Tuesday, March 2, 2021

This One Time at a Munch ... AKA, More Evidence That W2K has horrible luck meeting people...

 "Have we talked before?   I swear I know you...," she said, squinting slightly as she tilted those heavily permed blond frosted flake---er, locks, to the side.  It offered a very fetching view down the solid wall of peroxide bleached hair straight into a valley of cleavage that was very definitely on view.   (If only I was a nice, normal asshole, like my first partner, Kenny...I'd take the invitation and enjoy the sights.  Instead, I'm saddled with a lifetime of old world manners and new world guilt -- so I stare straight ahead and set a reminder to repeatedly call myself a loser later.  It's a personality flaw.  I'm working on it.)

I kept the careful, blank smile that comes so naturally in my profession and nodded slowly, because friendly, affirmative body language always makes little white lies more believable --  

"No, I don't think so....I don't get out much.  Really don't."

Lying man whore.  

"Are you suuu--re?  Maybe you were here last month?   Or at Passional?" she asked, stretching the words, obviously putting the hamster on the wheel into overdrive.  Poor hamster.  All those peroxide fumes.  

"Pretty sure," I re-lied.  

Once is polite, lying twice is rude... bad man whore.      

Well, I'd be a man whore if I just took the one-offs at play parties instead of going to munches and single's events looking for an actual relationship.  

It might be nice to be a man whore.  I should ask Kenny.  
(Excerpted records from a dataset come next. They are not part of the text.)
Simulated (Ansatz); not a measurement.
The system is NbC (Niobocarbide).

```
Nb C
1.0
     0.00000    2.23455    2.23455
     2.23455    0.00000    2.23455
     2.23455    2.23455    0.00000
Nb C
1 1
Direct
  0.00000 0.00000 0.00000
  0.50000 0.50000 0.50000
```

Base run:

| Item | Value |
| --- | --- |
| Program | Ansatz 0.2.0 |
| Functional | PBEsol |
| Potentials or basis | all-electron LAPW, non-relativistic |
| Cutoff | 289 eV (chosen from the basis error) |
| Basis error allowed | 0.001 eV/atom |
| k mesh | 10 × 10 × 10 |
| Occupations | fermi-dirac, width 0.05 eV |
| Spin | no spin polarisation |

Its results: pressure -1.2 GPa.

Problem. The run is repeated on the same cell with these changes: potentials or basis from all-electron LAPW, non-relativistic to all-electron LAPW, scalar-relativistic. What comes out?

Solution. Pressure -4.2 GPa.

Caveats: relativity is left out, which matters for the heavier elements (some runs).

With the vague, empty smile fixed firmly in place, I nodded again, looking around the mostly empty back room of the bar and ticking off the faces against any recent face sheets, warrant pages and digital security images that had come across my desk.   Nada.   Not a one.  I recognize not a single face tonight.  Should have been a great night to be a cop at a kink event - not one face from a wanted sheet, previous arrest or open warrant.  

Until Frosted Flakes.

Because I'm a lying (not quite) man whore who helped in processing her when my previous partner (and supposed wingman, if she hadn't skipped out on me by text ten minutes after I got here...fucking Christa) arrested her three months ago for Agg Assault.  And simple assault.  And possession of an instrument of crime (PIC, like a "pick axe").  And recklessly endangering another person.   Also known as the Philly combo.  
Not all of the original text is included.